In the quickly changing landscape that is bitcoin trading, it is wise to keep a close on eye on as many indicators pointing to future bitcoin prices as possible. Some of these indicators provide us with hints and clues while others seem to give a lot more than that. Currently, it seems that looking at the price of the Yuan against the dollar is one of the latter – that is, if past price action repeats itself.
On several occasions, Bitcoin has surged at the same times the Yuan has lost value. And, while there is still reason to question a direct link between the relative strength of the Yuan and Bitcoin, there is also plenty of reason to keep on eye on the Yuan’s devaluation, just in case the correlation between the two is, in fact, an indicator of higher prices for Bitcoin.

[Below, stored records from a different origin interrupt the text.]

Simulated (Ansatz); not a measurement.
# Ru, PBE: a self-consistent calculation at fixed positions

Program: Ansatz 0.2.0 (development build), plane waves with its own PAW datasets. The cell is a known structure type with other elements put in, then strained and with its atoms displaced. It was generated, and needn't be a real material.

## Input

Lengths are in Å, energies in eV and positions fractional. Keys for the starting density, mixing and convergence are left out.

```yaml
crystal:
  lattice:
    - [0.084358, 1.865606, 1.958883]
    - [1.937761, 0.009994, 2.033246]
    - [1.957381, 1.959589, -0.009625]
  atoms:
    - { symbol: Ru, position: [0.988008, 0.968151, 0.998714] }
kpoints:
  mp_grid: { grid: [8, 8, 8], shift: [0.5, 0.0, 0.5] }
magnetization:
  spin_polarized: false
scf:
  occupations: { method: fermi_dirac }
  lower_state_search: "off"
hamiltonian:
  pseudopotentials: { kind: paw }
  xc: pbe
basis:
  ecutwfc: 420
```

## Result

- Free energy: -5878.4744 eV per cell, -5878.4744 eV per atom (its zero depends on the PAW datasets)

Earlier this week, the Yuan suffered a slip in value that has devalued the Chinese currency by nearly 1.5% since the beginning of the month, and more than double that figure since the beginning of the year. The Yuan is now trading at 8-month lows while Bitcoin seems to be gaining traction.
China’s currency losing value may have something to do with recent turbulence with the US and its threats to sanction the country in response to its recent moves to restrict life in Hong Kong, as similar political moves in the past have had a similar effect on the Yuan’s strength.
Previous Correlation Between Bitcoin and Yuan
Historically, we have seen the relationship between a weakened Yuan and stronger Bitcoin on three distinct occasions: in 2015, 2016, and then again in 2019.
In 2015 and 2016, the price correlation was very close, with charts appearing almost identical between the two. In 2015, China’s currency fell by more than 5% throughout the course of the year while BTC soared to levels above the 30% mark. Similarly, in 2016 when the Yuan lost more than 7% of its value against the USD, the world witnessed Bitcoin prices increasing to nearly 125%.
The relationship between the Yuan and BTC is interesting but whether one has a direct effect on the other remains to be seen.
One working theory suggests that as China’s currency slips, many Chinese nationals move their assets into Bitcoin as a way to protect their investments. It is an idea that many are increasingly convinced of, especially seeing as how the timing between the price action for the two assets are so closely linked to one another.
If the coming months prove to play out as many are expecting – with the Yuan slipping to new lows while Bitcoin’s value increases, the link between the two would become even more cemented into the minds of many analysts.
All with all things related to Bitcoin, the possible connection between the Chinese Yuan and BTC prices is interesting but should be considered in correlation with other indicators as well. While there may indeed be a connection to speak of, we also have to look at other factors driving Bitcoin prices, such as growing institutional involvement in the cryptocurrency, and exploding derivatives market, and an expected increase in value as a result of the effects of the recent halving event. This possible indicator between China’s currency and Bitcoin is yet another box to take when cross-referencing data related to Bitcoin price speculation.